For Cheryl Bernard, 2010 Olympic silver medallist, there is no chance a comeback is on the horizon. Not soon, not ever.

“You will not see me back, in a competitive capacity, on the ice, no,” she said succinctly, in response to the question of her ever returning to a game that has been a large part of her life since the age of eight.

“When I make a decision it’s done,” she explained, over the phone, from her home in Calgary. “I’ve gotten myself and my mind around all the other things that I want to do. I will make it so there’s really no way for curling to come back in. That’s just the type of person I am.”

It’s a serious answer to a serious query. There would be more of the same, but also plenty of that well-known Bernard humour and self-deprecation, in a conversation that touched on everything from the changing face of curling, to the heartbreak of Olympic shortfall, to the possibility of bringing her winning charm to the broadcast booth in the future.

At 47 years of age, Cheryl Bernard is very much done with the sport that she still loves, at least on a full-time basis, announcing her retirement earlier this week after months of soul searching. As well as plenty of shin splints, I imagine.

The insight and the soreness came from Bernard’s training for and running of her first marathon, which she completed earlier this month. It was not just a physical test. It was a psychological one, with Bernard looking for an emotional catalyst that would decisively signal she could find her competitive hunger satiated outside of the game she's played for some 39 years.

“I wanted to know that I could throw myself into something else and love the training in a different sport,” she said of her foray into long distance running. “And push myself at a different sport.”

While successful completion of the traditional 26 mile run brought the confirmation Bernard was looking for, the seeds of retirement were planted earlier in the year. During the Alberta Scotties, last January, there were whispers that the four - time provincial champ might just be finishing up her career. When Bernard asked for a DVD copy of her loss to Val Sweeting in the final, as a memento, you knew odds were that she was finished.
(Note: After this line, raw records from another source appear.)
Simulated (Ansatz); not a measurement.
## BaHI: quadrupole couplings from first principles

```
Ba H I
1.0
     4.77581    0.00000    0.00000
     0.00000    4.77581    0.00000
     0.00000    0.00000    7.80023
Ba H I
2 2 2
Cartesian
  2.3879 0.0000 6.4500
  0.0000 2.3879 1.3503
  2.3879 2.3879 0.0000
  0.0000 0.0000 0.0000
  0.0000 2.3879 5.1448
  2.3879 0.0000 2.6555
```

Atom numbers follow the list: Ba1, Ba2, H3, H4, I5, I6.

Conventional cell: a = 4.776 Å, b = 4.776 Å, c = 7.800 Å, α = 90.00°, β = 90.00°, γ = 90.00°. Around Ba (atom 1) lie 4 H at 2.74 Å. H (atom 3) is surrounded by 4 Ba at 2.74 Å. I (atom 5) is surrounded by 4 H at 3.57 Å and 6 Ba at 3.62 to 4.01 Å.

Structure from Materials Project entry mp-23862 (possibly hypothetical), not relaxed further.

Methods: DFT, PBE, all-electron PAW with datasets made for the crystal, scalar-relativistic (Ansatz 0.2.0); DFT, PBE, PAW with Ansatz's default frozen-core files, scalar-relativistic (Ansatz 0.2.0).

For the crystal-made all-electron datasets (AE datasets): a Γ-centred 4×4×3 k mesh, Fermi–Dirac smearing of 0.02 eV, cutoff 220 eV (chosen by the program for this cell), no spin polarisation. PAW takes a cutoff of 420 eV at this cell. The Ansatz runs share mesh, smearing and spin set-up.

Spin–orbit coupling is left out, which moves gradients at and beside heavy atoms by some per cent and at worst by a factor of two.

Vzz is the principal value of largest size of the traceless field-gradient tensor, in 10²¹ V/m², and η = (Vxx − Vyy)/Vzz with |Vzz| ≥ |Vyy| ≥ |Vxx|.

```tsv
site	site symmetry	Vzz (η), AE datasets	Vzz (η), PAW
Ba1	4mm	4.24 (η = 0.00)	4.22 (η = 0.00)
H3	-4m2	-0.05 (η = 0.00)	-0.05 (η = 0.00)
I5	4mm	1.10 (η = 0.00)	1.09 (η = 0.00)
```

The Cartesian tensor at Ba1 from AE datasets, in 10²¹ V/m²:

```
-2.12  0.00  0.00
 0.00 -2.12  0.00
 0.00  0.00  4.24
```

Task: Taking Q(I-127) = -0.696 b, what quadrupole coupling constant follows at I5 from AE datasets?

Quite finished, it turns out. While Kevin Martin’s retirement was quickly followed with announcements about his continued, high level, involvement in the sport, Bernard’s was followed with the sense that she’d like to fill her life with a wide variety of experiences, with curling being only part of the picture.

“My concern was what do I replace those millions of hours that I devoted to curling with? What will I do? I’ve really thought that through and found some great things.”

She’ll have her chance in the TV booth, if she wants it. When Bernard debuted in that capacity at the 2012 Players’ Championship, she took to it quite naturally.

“I enjoy doing that. I enjoy analyzing the game,” she said. Then, adds, cautiously: “To sit in the booth for a week for six, seven hours a day? I don’t know that that’s me.”

“I think there’ll be some doors open that might not strictly be broadcasting,” she continued. “It might be more where I can do some in-depth stuff with the players. I love that kind of digging in and finding out great things.”

Bernard has an understanding of the psychological rigours of the game and the obvious grip on strategies that veteran skips possess. Those qualities, along with her positive outlook when it comes to meeting challenges, might just make her a damn fine coach. Coaching, however, is a bit too much like playing for that to make sense for her.

“Maybe just stepping in for a weekend,” Bernard mused. “I don’t think I could coach a team for a year. If I was going to do that I think I’d rather be on the ice myself. The commitment it takes is just as much as a player. If not more.”

“To do a day or a weekend or a kind of a guest appearance for a team that I thought had great potential, that kind of excites me. I think I could be a lot more effective that way than to be a year-long coach with a team. It (full-time) wouldn’t do them any good, or me, either.”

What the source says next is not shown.